All heatpipes can do is better distribute heat throughout the phone's body to avoid a hot spot. It doesn't lift the thermal constraint at all.

The main reason modern phones CAN have a larger battery than flip phones is because they have much larger screens, so there is more area under which to fit the battery.

One of Samsung's engineers even said the reason they followed the no name Chinese companies that started the "phablet" trend is because it allowed them to make the battery bigger without making the phone thicker.

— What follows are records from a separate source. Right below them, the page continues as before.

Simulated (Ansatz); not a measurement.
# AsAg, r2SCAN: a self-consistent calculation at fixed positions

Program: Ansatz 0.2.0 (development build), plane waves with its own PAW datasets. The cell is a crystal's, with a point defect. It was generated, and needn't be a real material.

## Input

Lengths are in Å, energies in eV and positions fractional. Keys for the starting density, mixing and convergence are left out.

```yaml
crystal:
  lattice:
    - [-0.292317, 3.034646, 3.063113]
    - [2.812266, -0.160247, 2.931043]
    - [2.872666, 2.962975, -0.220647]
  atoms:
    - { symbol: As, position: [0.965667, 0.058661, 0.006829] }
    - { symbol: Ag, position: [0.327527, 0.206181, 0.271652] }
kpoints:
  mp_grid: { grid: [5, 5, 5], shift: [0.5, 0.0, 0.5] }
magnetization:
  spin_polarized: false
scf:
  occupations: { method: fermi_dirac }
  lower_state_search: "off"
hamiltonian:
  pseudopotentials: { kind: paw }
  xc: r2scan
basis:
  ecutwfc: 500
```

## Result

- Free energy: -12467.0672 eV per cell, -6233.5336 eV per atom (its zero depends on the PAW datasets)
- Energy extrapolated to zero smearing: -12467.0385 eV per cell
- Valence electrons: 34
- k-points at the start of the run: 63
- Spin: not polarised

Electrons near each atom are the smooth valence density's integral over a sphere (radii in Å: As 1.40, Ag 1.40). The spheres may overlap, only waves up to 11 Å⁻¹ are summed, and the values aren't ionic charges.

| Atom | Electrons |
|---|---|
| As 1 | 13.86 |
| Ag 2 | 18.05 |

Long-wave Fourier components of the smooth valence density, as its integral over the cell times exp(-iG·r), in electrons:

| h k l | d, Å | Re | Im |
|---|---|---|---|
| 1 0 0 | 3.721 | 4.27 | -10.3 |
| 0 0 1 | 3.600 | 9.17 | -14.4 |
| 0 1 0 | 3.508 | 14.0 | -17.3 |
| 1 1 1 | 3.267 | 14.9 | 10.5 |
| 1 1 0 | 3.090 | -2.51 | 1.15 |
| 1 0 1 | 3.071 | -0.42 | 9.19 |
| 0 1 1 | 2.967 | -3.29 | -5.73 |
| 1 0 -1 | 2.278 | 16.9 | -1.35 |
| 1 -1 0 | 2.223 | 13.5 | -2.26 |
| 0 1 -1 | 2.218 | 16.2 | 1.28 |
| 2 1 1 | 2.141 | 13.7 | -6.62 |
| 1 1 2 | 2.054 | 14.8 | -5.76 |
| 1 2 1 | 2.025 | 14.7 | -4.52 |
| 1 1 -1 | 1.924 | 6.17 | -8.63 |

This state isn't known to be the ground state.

If you can spread the heat to a wide enough area it does mean that you can run hotter than you otherwise could. Of course no one wants to carry around a sophisticated cooling system in their phone because the extra bulk and weight just aren't worth the tradeoffs.

Flip phones also weren't the only popular devices prior to modern smartphones. Nokia had those large candy-bar style phones that were incredibly popular and had plenty of room for battery.

 

[IntelUser2000]

I'm saying, flip phones also lasted for weeks before recharging. That's in use, not just idling.

You add more features, you use more power. That's how things go.

 

[Doug S]

I'm saying, flip phones also lasted for weeks before recharging. That's in use, not just idling.

You add more features, you use more power. That's how things go.

What flip phone did you have that lasted weeks in use as opposed to weeks of standby time? I had a Razor for a couple years, I charged it every few days. I charge my 11 Pro Max every two days (and used to charge it every three when it was brand new) despite using it more hours per day. Granted today that use is almost all apps and messaging, with almost no calling.

The Razor was almost all calling with a little messaging and the only time I ever did anything else was using klunky WAP capability to check the radar when I was golfing to see if the dark clouds approaching contained rain or not lol!

 

[coercitiv]

All heatpipes can do is better distribute heat throughout the phone's body to avoid a hot spot.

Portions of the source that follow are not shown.